You didn’t notice me at all and if you did you were probably just a little weirded out by the old guy holding a purse and leaning against the bra rack. I’m not a weirdo, though. I was holding the purse for my wife, who was trying on a dress for a dinner party neither of us wants to attend, but which we will attend anyway. The bra rack is just the closest rack to the changing room. After laundering about 10,000 bras I’m afraid they have lost their entire mystique.

You, the tall girl with the cute pierced belly button and the thong undies pulled way up high over your pants, you were holding up this dress. You laid it against yourself and tilted backward so the fabric draped over you and you tried to look down at how it might fit and you asked your friend, the tongue-pierced girl, “Do you think Bobby will like me in this?”

I know the answer to that question and a far, far more important question. If you just listen to me, I will save one of the two of you from an eating disorder of some kind and a host of self-esteem issues and if you ever become poets, then I will have saved you from an entire volume of maudlin crap about how society doesn’t think you are pretty enough, and how Barbie made you purge while considering a boob job. You won’t listen. When I was a teenager, around your age, my friends would come pick me up to go out. I’d say to my mother, “Can I get a few bucks so I can get high with my friends?” and she would smirk about what a cool mother she was and the funny joke we were telling because she thought I was going to buy a soda and some chips. That’s how you will listen.

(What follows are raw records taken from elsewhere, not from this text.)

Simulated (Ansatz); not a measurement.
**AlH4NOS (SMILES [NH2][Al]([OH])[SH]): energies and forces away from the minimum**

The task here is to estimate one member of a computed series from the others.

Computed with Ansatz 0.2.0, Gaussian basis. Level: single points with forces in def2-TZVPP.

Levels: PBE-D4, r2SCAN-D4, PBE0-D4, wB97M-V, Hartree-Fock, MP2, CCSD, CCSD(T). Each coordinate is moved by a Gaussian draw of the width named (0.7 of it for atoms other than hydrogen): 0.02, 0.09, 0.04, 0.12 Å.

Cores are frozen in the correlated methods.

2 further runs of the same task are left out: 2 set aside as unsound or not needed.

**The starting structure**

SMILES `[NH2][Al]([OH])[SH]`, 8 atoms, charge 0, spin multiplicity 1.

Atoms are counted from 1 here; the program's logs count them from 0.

Here is my life-changing secret:

The most attractive thing about a woman is proximity.

One time this woman hit on me real subtle-like. She just only talked a little and half-smiled and I thought it was a total accident that her breast touched my arm for one tenth of a second. Only much later, weeks later, did it occur to me that she might have been interested. This other time I was dancing with a woman who had asked me to dance and she leaned into me and said over the music, “I want to fuck you so bad.” We dated for months, until she dumped me.

I can’t remember one single thing about what either one was wearing.

So, do whatever you like to impress your girlfriends, but just know that is what you are doing. If you want to attract a man, go stand next to him. That will do it. If you chicken out and do that “friends” thing, he will still be attracted, but instead of hitting on you he will go home and use AOL Instant Messenger to send you notes from “MrWrite” to you, “ladygodiva2345621,” using just one hand. So, really, that is the long way around because it will be months before one of you suggests, all wide-eyed and harmless, that you give it a try or some other nonsense like people make up so it’s okay to do what they had in mind from the beginning.